After an extra-ordinary bout of Christmas vacations and a dazzling New Year, it was certainly heartbreaking for all of us to return back into our ordinary lives. And even more so for us kids, especially Sharman and Devarsh who have both head back to their hostels and won't be back home until May. Gauri, Ishaani and I made our painful way to school today, and I think if Ishaani had to top the melodrama list in the morning, all she needed to do was cry tears of blood.
On another note, Mota Babuji has caught pneumonia, so the doctors have advised him to take utmost care of himself. He's healing and in general he is recovering rapidly, but still I do find him overexerting himself. I don't like it when he is ill, it makes me feel strangely vulnerable; as though someone has stolen away part of my energy.
But he asks me not to panic much about his health and says that he'll become alright soon. He promised to take me to the BSE building thrice this time during our vacations. And not just that, he also promised to teach me more about the stock markets and a little more about the SENSEX so that I can get a little more understanding of the entire subject.
I really, really think that I must have done some really good deeds in my last life to have got Mota Babuji and Ishaani in my life. And like always, he has a motivational quote awaiting us. As we were leaving for school today, he simply told us that the most important thing was to enjoy your life - to be happy - it's all that mattered at the end of the day.

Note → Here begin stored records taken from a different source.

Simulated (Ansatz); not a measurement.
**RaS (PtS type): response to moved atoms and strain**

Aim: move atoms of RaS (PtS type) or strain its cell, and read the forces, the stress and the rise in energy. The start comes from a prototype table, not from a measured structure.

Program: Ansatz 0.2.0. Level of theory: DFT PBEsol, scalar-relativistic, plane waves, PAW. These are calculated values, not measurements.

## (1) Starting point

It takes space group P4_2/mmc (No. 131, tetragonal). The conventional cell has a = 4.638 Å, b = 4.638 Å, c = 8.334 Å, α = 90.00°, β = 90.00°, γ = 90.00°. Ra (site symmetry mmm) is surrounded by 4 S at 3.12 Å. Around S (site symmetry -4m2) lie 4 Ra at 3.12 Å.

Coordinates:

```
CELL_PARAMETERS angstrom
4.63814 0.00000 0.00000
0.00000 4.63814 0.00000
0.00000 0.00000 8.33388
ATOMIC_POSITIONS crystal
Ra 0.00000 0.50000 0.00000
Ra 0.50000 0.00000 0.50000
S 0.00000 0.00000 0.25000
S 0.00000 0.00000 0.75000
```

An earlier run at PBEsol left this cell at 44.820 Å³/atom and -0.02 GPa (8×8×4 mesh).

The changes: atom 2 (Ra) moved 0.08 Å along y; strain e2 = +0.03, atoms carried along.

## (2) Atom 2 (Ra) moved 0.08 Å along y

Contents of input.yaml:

Ahem, coming back to my academic life, I submitted all my projects that's been getting at me all this break, so finally it's adieu to Science, History, Geography, Economics and my triad languages of English, Hindi and Marathi. What a blessing! Not just that, I've completed my syllabus as well for our upcoming internal exam, so that's a double hurray.
If truth is to be asked, I cannot simply understand why we have the whole syllabus of our second internal exam when we have nearly a month and a half in hand till the finals. The teachers say that it's to give us a hang of how it feels in the 10th and how the month and a half would be utilized in revision, but still.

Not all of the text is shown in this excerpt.